In Japan, 7-Eleven Was Going To Serve Beer

In Japan, 7-Eleven Was Going To Serve Beer

Not just sell it, but have a Kirin beer dispensing machine in store for perfect foamy pours. Think a Slurpee machine, but for beer.

As Yahoo! News Japan and PDR-san report, 7-Elevens in Japan were supposed to have beer machines as a test rollout at several branches. A small cup of beer would cost 100 yen ($US.89 ($1)) and a medium 190 yen ($US1.69 ($2)).

Of course, you could always buy canned beer, but these machines were supposed to give people frothy brews at rather cheap prices.

But 7-Eleven announced today that it won’t be serving beer. But why? The country doesn’t have open container laws and while it’s rather gauche in Japan, you can legally drink on the street.

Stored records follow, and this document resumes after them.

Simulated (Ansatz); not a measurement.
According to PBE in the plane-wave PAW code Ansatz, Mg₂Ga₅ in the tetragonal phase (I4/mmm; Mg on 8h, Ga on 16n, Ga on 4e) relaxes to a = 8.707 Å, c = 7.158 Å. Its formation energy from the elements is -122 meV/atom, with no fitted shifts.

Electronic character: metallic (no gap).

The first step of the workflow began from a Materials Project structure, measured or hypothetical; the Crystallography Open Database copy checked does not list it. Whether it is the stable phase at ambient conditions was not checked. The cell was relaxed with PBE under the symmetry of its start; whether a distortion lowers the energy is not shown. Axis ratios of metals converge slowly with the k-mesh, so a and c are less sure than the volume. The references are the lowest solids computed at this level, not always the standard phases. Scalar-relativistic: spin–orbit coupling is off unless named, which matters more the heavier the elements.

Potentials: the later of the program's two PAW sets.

According to Yahoo! News Japan, 7-Eleven said the demand and interest have been exceedingly high, so it decided to suspense the rollout due to sales structure. 7-Eleven Japan said whether or not it will resume the rollout is TBA.

As PDR-san points out, however, the self-service coffee machines in Japanese convenience stores are already too complicated for some customers, so adding alcohol into the mix, and it could cause all sorts of problems for stores and employees. That is speculation, but it seems like a more likely reason.